When Sports Illustrated's Gilberto Manzardo mapped out the “ideal landing spots” for the top free agents still sitting on the market two weeks before the 2026 NFL Draft, one line quietly jumped off the page for Atlanta Falcons fans.
“Ideal landing spot for Stefon Diggs: the Atlanta Falcons.”
This was a national outlet looking at the league, looking at the tape, and landing on Atlanta as the cleanest football fit for a veteran receiver who might not even have much of a market. And the reason they gave is the part Falcons fans can’t ignore.

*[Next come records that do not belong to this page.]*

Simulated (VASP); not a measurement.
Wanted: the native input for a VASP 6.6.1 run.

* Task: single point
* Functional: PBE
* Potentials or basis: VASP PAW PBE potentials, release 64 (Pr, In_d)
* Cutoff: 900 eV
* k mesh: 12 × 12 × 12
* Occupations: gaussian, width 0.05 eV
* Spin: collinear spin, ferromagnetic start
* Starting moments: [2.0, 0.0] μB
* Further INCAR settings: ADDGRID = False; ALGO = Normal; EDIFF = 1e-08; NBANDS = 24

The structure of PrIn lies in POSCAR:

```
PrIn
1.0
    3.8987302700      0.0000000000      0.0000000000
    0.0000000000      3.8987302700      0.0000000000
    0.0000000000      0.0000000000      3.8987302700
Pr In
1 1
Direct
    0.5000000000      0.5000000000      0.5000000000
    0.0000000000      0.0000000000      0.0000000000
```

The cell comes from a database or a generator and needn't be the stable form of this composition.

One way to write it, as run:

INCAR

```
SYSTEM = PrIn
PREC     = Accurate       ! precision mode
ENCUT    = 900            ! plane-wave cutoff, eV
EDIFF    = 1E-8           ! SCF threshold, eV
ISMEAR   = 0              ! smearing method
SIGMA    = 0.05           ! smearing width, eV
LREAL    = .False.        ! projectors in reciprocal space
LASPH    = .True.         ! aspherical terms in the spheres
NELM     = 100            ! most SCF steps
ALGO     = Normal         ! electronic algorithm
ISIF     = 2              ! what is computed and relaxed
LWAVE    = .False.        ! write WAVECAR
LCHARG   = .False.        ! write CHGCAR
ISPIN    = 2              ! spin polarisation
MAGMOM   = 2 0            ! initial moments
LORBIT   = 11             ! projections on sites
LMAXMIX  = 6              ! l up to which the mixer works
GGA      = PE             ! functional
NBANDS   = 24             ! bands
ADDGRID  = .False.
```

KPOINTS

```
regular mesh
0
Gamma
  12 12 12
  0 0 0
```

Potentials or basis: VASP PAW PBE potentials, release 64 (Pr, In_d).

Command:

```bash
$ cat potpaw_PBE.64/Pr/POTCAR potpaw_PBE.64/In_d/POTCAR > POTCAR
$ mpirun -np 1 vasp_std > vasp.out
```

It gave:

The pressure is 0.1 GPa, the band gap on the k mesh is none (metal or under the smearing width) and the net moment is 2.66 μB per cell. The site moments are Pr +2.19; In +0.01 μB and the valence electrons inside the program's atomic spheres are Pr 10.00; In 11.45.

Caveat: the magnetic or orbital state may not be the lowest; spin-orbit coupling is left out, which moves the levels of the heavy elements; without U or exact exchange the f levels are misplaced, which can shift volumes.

“Diggs had a memorable comeback season… stepped up when it mattered most and gave Drake Maye a much-needed security blanket.”
The Atlanta Falcons should not sign Stefon Diggs for a multitude of reasons
Diggs is 33. He’s coming off of legal issues that have clearly cooled his market. He’s unsigned deep into free agency for reasons that have nothing to do with football. But he still put up 85 catches and 1,013 yards as the top target in a New England Patriots offense that went to the Super Bowl.
But if you strip away the legal issues, the price tag, the personality, and the age, what’s left is a very specific player type. A veteran route technician who makes life easier on a young QBj. That’s what made the Falcons pop as a fit.
Atlanta has Drake London, Kyle Pitts, and Bijan Robinson. What they don’t have is a veteran route technician who can separate on third down, win immediately off the line, and make life easier for Michael Penix Jr. (or Tua) the way Diggs did for Drake Maye. And Jahan Dotson and Olamide Zaccheus don't move the needle all that much-- if at all.
What this says about the Falcons (not Diggs)
This is where the story gets interesting. Multiple outlets have pointed out the same thing from different angles:
- Stefon Diggs may not have much of a market
- Atlanta badly needs another receiver after moving on from Darnell Mooney
- The draft is likely where they solve it
- A veteran like Diggs would be the perfect bridge for Penix
You can dismiss the idea because of price. You can dismiss it because of the off-field situation. But you can’t dismiss what it reveals: The Falcons need exactly the kind of receiver Stefon Diggs is. A separator. A route winner. An elevator of quarterbacks. That archetype is now on the radar.
Cause if Diggs is the “ideal fit,” then the Falcons’ draft board at wide receiver likely looks for elite route runners over raw athletes, immediate separators over developmental traits, and players who help Penix or Tua on Day 1, not Year 3.
That’s the real takeaway. Stefon Diggs isn’t the plan. He’s the template. And SI accidentally pointed directly at it.